Executive summary outlines blueprints for dealing with vacant, dilapidated properties.

THE PROPOSED master plan for the Philadelphia Land Bank cleared a major hurdle yesterday when it gained the approval of City Council's Public Property and Public Works Committee.

The land bank - Philly's first - is a budding quasi-governmental agency that will soon consist of a smorgasbord of vacant, blighted and tax-delinquent public-owned properties across the city. Its purpose is to streamline the acquisition and disposition of vacant real estate and transform it into productive use.

The proposed Land Bank Strategic Plan offers recommendations in its executive summary, such as reporting the sale and reuse of property during its first year of operations and beginning the complex process of transferring all city-owned properties to the land bank, for starters. It lays out a timeline of target goals to be achieved over the next five years.

"Vacancy is a citywide problem. The land bank is an opportunity to address that problem," said Scott Page, an author of the plan and one of many advocates who testified yesterday before the committee.

"Highlights of the strategic plan include identifying what, where and how many potential land-bank properties there are. . . . We think this is a powerful implementation tool."

Page said Philadelphia has 32,000 potential land-bank properties.

"This is a menu of options," he said of the strategic plan.

More than two dozen people testified in support of adopting the plan, from representatives of the building trades to community-development corporations to land-preservation alliances.

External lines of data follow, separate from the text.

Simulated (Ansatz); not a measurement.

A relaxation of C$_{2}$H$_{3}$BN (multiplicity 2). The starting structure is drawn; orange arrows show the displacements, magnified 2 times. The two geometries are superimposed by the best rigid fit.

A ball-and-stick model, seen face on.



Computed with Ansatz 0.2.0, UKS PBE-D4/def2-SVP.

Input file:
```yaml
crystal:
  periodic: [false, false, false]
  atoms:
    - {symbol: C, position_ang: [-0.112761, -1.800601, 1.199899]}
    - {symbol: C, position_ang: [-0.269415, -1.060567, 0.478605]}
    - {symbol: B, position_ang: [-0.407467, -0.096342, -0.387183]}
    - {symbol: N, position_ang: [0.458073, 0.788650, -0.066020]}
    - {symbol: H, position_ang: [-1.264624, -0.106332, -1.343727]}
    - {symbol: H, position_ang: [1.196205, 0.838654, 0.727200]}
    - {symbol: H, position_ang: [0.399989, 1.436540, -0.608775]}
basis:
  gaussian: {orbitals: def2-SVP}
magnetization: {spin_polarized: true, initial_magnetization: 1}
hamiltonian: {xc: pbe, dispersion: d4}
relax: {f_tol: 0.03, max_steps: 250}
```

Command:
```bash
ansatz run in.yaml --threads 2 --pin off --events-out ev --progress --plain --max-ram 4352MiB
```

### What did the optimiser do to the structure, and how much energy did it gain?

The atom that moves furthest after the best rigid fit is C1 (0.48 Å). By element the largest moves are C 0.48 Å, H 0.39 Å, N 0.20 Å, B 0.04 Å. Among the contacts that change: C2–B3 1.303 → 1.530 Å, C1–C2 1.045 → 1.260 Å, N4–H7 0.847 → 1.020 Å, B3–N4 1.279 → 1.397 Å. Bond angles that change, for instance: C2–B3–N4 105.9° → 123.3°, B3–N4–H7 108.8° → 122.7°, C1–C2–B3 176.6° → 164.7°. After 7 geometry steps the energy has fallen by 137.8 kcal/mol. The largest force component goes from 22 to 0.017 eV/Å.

"We believe that the driving principles behind the strategic plan as it's written - particularly the goal of reinforcing open-space initiatives and urban agriculture - will be tremendously valuable in our city's push to reduce vacant land," said Nancy Goldberg, a spokeswoman for the Pennsylvania Horticultural Society.

Some Council members seemed to support those sentiments.

"We're a long way from having a fully implemented process, but this strategic plan is an excellent first step to laying the vital groundwork that we need to do," said Councilwoman Maria Quinones-Sanchez, primary sponsor of the original land-bank legislation.

If the strategic plan is approved by the full Council, the land bank can begin identifying properties slated for reuse, give formal notice of public hearings on those parcels and invite input from neighbors before taking action.